Andrade returns to baseball roots

Gavilan Athletic Director Ron Hannon wasted little time in
finding a new coach for the baseball team after Mike McCormick
surprisingly turned in his letter of resignation earlier this week
to accept a full-time assistant job at Chico State.
Neal Andrade, who has coached the San Benito High School
baseball team for the past three years and a Live Oak graduate, was
named the new Gavilan head coach Thursday.
Gavilan Athletic Director Ron Hannon wasted little time in finding a new coach for the baseball team after Mike McCormick surprisingly turned in his letter of resignation earlier this week to accept a full-time assistant job at Chico State.

Neal Andrade, who has coached the San Benito High School baseball team for the past three years and a Live Oak graduate, was named the new Gavilan head coach Thursday.

Because Andrade is well respected by area baseball players, Hannon said Andrade would make the perfect coach to help Gavilan continue to rebuild its program.

“It was very import for us to hire a local coach, someone who understands the community and understands the appreciation our community has for baseball,” Hannon said. “Neal has grown up here. He was successful as a player and was a good coach.”

Andrade was an assistant coach at Gavilan from 1997 to 2000 before he accepted the head coaching job in Hollister.

“He’s familiar with the community college ranks and with this conference,” Hannon said. “His connection, especially in Hollister, which right now is producing some really good baseball, is important. I think he will be able to continue the success that Mike McCormick has brought to the program in the last two years.”

McCormick inherited a 1-41 team when he arrived at Gavilan College and immediately made an impact – winning five games his first season without much time to recruit and then upped the win total to 14 in his sophomore campaign. He returns to Chico State where he was an assistant on the college’s national championship squad a few years ago.

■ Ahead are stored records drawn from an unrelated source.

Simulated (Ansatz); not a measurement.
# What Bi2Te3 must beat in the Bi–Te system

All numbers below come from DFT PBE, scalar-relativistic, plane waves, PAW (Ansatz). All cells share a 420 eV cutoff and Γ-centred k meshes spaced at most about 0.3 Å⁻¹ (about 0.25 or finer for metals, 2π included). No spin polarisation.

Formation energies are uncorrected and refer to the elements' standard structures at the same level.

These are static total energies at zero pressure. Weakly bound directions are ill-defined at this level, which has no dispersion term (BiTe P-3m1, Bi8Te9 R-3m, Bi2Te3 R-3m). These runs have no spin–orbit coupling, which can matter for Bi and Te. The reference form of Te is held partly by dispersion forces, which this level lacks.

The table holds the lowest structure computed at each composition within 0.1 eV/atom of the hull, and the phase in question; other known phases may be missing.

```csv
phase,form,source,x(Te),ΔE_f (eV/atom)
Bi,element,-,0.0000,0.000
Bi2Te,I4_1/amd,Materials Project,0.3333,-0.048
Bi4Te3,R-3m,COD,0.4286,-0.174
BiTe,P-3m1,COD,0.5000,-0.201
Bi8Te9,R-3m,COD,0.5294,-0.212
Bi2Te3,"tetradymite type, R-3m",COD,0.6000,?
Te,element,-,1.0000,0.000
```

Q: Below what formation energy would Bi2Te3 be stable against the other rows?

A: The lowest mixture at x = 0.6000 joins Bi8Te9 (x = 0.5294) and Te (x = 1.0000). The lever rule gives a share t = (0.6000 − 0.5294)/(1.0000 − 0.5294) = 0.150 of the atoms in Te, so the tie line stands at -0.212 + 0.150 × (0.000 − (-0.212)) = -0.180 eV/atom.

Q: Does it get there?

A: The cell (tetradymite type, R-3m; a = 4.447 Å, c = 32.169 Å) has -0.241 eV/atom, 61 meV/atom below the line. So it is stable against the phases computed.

“We wish Mike all the success in his efforts to move on to the next level at a four-year school,” Hannon said.

Freshman John Kirkish, an outfielder and pitcher out of Gilroy High, went to his first day of school on Tuesday at Gavilan College only to be told by a friend in class that the man who recruited him was gone.

“I was really shocked,” Kirkish said. “He’s awesome, too. He’s an excellent coach. I just feel like he was building something and he doesn’t get to finish what he started. He was building a really good program.”

Kirkish remained positive about the surprising news, though, even if it means he has to prove himself all over again to a new coach.

“I know what I can do. I’m not worried about it if I play like I know I can,” Kirkish said. “It just makes me want to prove myself more.”

Several names were tossed around for the head coach spot, including Gavilan assistant coach Kent Cote, but Hannon felt Andrade would be the best fit after being recommended for the position by several people.

“I am really excited about this,” Hannon said. “I think our returning players will be excited. There was a bunch of names that kind of got thrown out there. Neal’s name was one name that was thrown out there several times. I felt Neal could come in and pick up the pieces. I couldn’t find a bad thing about Neal.”

During his three years at San Benito High, Andrade led his team to a 62-24-1, including two league co-titles and a Central Coast Section semifinal appearance in 2002. Andrade said he had mixed emotions about leaving Hollister where he has enjoyed so much success as a coach.

“I have nothing but positive things to say about my time at San Benito High School,” Andrade said. “I am excited about working with kids I know from Hollister and kids I was competing against at other high schools.”

Andrade said he hasn’t mapped out his battle plan for the offseason and won’t know exactly what needs to be done for recruiting or setting up games until he talks with Hannon a little more.

“I want to continue to get the program back to its winning ways like is was when I was a player and coach there,” Andrade said. “I was up there kind snooping around the field when I heard McCormick had resigned. It was kind of an eerie feeling. It looks a little different from when I was there. But it felt like a place I belonged, and it kind of felt like home.”

For Andrade, having more time to plan for the season was a plus to accepting the job.

“The only thing that was tough to get used to going from college to high school was the lack of time you have to put into your program,” Andrade said. “Here, not as many of the kids play multiple sports. Most of the kids spend nine to 10 months preparing to play collegiate ball, which it does take to have a successful season.

“I am excited to have six or seven months to plan for a season, whereas in high school, you didn’t even have six or seven weeks,” Andrade added. “Every level you step up, the level of commitment has got to step up as well, otherwise you are not going to succeed as an individual, coach or as a team.”

Andrade said he couldn’t pick out just one favorite memory from coaching at San Benito but said he enjoyed “seeing the kids go through the program and grow as individuals and seeing them get excited about playing at the next level.”

Ever since Andrade became a head coach, he has been a big proponent of encouraging his players to play ball collegially. Now he may have the chance to be a recipient of his philosophy.

“It will be a learning process for me in the next few weeks starting off especially this late,” Andrade said. “But I am excited about it.”

Andrade is being introduced to some of the potential players during the Fall Ball Fundamentals class on Monday. The season officially begins on Jan. 15.